From: Juergen Borleis <jbe@pengutronix.de>
To: ptxdist@pengutronix.de
Subject: [ptxdist] [PATCH 01/20] rootfs: keep /var writable, even if the rootfs is read-only
Date: Wed, 5 Jun 2019 14:54:02 +0200 [thread overview]
Message-ID: <20190605125421.20087-2-jbe@pengutronix.de> (raw)
In-Reply-To: <20190605125421.20087-1-jbe@pengutronix.de>
Having a read-only root filesystem is always a source of pain and trouble.
Many applications and tools expect to be able to store their state or
caching data or at least their logs somewhere in the filesystem.
The '/var' directory tree has a well known structure according to the
"File System Hierarchy Standard" and is used by all carefully designed
programs. Thus, this change provides a way to have this '/var' directory
tree writable, even if the main root filesystem is mounted read-only. It
uses an overlay filesystem and by default a RAM disk to store changed and
added data to this directory tree in a non persistent manner.

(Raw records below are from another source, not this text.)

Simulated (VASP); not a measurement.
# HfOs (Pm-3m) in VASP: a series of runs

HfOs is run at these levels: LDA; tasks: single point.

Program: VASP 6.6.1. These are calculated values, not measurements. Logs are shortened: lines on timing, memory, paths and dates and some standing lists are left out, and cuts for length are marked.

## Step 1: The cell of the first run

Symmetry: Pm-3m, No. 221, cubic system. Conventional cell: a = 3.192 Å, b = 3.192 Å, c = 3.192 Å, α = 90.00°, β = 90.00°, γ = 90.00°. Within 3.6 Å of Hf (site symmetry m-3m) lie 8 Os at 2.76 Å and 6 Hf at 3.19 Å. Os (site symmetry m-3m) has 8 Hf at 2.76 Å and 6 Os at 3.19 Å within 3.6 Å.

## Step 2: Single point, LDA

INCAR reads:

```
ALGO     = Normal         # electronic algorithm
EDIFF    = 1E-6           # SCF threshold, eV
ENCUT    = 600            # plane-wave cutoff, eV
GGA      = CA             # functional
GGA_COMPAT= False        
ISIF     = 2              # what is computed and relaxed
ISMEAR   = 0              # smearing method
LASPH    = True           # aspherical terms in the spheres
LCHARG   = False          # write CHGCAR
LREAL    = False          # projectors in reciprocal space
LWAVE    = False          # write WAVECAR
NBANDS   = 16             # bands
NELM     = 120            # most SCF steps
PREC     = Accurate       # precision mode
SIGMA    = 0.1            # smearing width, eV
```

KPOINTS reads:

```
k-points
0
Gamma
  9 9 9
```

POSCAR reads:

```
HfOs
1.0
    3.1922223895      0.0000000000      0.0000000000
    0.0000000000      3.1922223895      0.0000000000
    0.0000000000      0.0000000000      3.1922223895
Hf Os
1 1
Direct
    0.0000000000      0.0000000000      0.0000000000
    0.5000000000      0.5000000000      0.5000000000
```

Due to the nature of the overlay filesystem the underlaying files from the
main root filesystem can still be accessed.
This approach requires the overlay filesystem support from the Linux
kernel. In order to use it, the feature CONFIG_OVERLAY_FS must be enabled.
The ugly details to establish the required overlaying filesystem are hidden
behind a "mount helper" for a dummy filesystem (here called 'varoverlayfs').
Thus, a BSP can change the overlaying filesystem by providing its own
'run-varoverlay.mount' in order to restrict the default RAM disk
differently or to switch to a different local storage.
The '/etc/fstab' file gets touched in this change, to enable some already
used RAM disks on demand, to gain backward compatibility if no overlay
approach is used.
Signed-off-by: Juergen Borleis <jbe@pengutronix.de>
---
doc/daily_work.inc | 97 +++++++++++++++++++
projectroot/etc/fstab | 6 +-
.../lib/systemd/system/run-varoverlayfs.mount | 10 ++
projectroot/usr/lib/systemd/system/var.mount | 10 ++
projectroot/usr/sbin/mount.varoverlayfs | 11 +++
rules/rootfs.in | 58 ++++++-----
rules/rootfs.make | 19 +++-
7 files changed, 180 insertions(+), 31 deletions(-)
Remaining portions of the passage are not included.